The Prudent Fiduciary

Scott Pritchard | Principal

A look at the major issues that are shaping fiduciary best practices today.

The Pain of Discipline vs. The Pain of Regret

February 2010

“We must all suffer from one of two pains: The pain of discipline or the pain of regret. The difference is discipline weighs ounces while regret weighs tons.”
                                                                                                      -- Jim Rohn

Recently a participant in a 401(k) plan for which we serve as the fiduciary advisor called me with some concerns.

“I’m just a little worried because the market seems to be headed down again,” she said. “Do you think I should change to a more conservative strategy?”

I asked the woman whether there had recently been any major changes in her life that would warrant a change in strategies. She assured me there had not – just that she had concerns about the market volatility. After I spent some time reassuring her that market volatility was an unpleasant, but unavoidable, part of equity investing, she finally calmed down and agreed to stay the course.

“You’re right,” she said. “Thank you so much. I just wish I had listened to you last year. I panicked and got out for a few months, but I won’t make that mistake again.”

As I hung up the phone, her last comment kept nagging at me. When had she gotten out? I wondered. And what was the impact on her portfolio?

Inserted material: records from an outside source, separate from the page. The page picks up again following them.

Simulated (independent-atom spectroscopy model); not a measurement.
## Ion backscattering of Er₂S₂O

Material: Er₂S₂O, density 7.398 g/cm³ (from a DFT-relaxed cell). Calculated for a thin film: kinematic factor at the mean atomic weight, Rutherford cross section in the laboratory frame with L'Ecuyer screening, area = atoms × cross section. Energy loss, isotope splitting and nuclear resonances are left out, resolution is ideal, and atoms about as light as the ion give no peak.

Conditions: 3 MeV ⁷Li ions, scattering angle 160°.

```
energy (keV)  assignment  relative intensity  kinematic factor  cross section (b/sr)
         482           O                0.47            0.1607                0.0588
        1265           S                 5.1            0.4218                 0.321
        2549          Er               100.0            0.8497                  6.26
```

After some brief research into the plan’s monthly statements, my worst fears were confirmed. The participant got out of the market on … wait for it … March 9, 2009 … the absolute bottom of the bear market. She then got back in about two months later on May 11.

The market has gained quite a bit since May 11, so it can be tempting to think she has done just fine even though she missed the first two months of an historic rally.

But when we consider what she actually missed in those two months we see the real damage done: In missing the first two months of the recovery, this participant missed out on a gain of 23.83%! And this was in a balanced portfolio of 60% stocks / 40% bonds; had she been more heavily invested in equities the opportunity cost would have been much worse.

In hard dollars, this not-hypothetical 401(k) participant’s $200k portfolio missed out on $47,660 in gains that were there for the taking. And with the loss of compounding on that amount over the next ten years (when she will reach retirement age), her momentary lack of discipline could end up costing her roughly $102,000 (assuming a hypothetical return of 8% for her portfolio).

Clearly, as in this case, we can’t always save participants from themselves; ultimately they make their own decisions about what to do with their money. Still, as fiduciaries, we must constantly strive to help participants avoid critical mistakes like this any way we can. We must continuously remind participants that saving for retirement is a long-term endeavor. We must help them avoid the short-term “noise” and stay invested in a well-diversified, low-cost portfolio.

If we don’t then they (and we) may face the long-term pain of regret that is far worse than the short-term pain of discipline.